Fading Gigolo is a four-star movie, or almost, and a good deal different from what you might expect.

For one thing, Fading Gigolo is written and directed by John Turturro-- Woody Allen co-stars with Turturro , but neither writes nor directs. And while the premise is Allen promoting and managing Turturro's career a companion with privileges for lonely women, it is not particularly sexy.

Even Sharon Stone, as Turturro's first customer and a woman looking for a threesome, is not the single-minded sex shark you might expect. Vanessa Paradis, best known in the U.S. as Johnny Depp's old girlfriend, is the lonely widow who becomes the heroine, but her story is one of the many surprises I'm not going to reveal.

There is a very sensual massage scene, but it is not at all erotic. Writer-director Turturro has a real gift for handling material that could so easily go wrong but doesn't. Allen's incessant justifying of what he and Turturro are doing is amusing, but what we see going on supports him. Turturro is providing his clients with a lot more than you might expect, and in fact a good deal less of what you'd think.
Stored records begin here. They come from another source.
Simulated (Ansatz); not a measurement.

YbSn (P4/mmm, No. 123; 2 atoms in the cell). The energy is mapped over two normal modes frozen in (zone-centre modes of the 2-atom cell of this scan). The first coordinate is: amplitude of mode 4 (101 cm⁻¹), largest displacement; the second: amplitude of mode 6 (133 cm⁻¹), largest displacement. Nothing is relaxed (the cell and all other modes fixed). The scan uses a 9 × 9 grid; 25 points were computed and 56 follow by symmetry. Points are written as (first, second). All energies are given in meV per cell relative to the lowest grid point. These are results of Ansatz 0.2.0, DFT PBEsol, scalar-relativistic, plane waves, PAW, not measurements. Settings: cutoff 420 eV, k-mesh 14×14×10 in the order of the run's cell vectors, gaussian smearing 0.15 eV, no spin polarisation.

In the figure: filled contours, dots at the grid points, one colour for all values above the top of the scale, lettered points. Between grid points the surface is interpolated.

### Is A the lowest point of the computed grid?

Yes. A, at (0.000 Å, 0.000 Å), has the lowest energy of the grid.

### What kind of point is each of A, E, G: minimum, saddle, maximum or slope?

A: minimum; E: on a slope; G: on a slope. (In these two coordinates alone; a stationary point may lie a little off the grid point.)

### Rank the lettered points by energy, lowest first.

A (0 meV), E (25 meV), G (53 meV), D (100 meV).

This movie may require tolerance of things you might draw the line at. Liev Schreiber represents a kind of morality police force I am assured does exist-- though I have never heard of it-- with its own court system, its rather unconstitutional policemen, and its justification in the fact that nobody is required to pay attention to it unless they accept it as part of their religious system.

I'm being too mysterious about Fading Gigolo, but I refuse to give away all the things that make it surprising and satisfying-- the people I talked to after the show didn't want me to do that.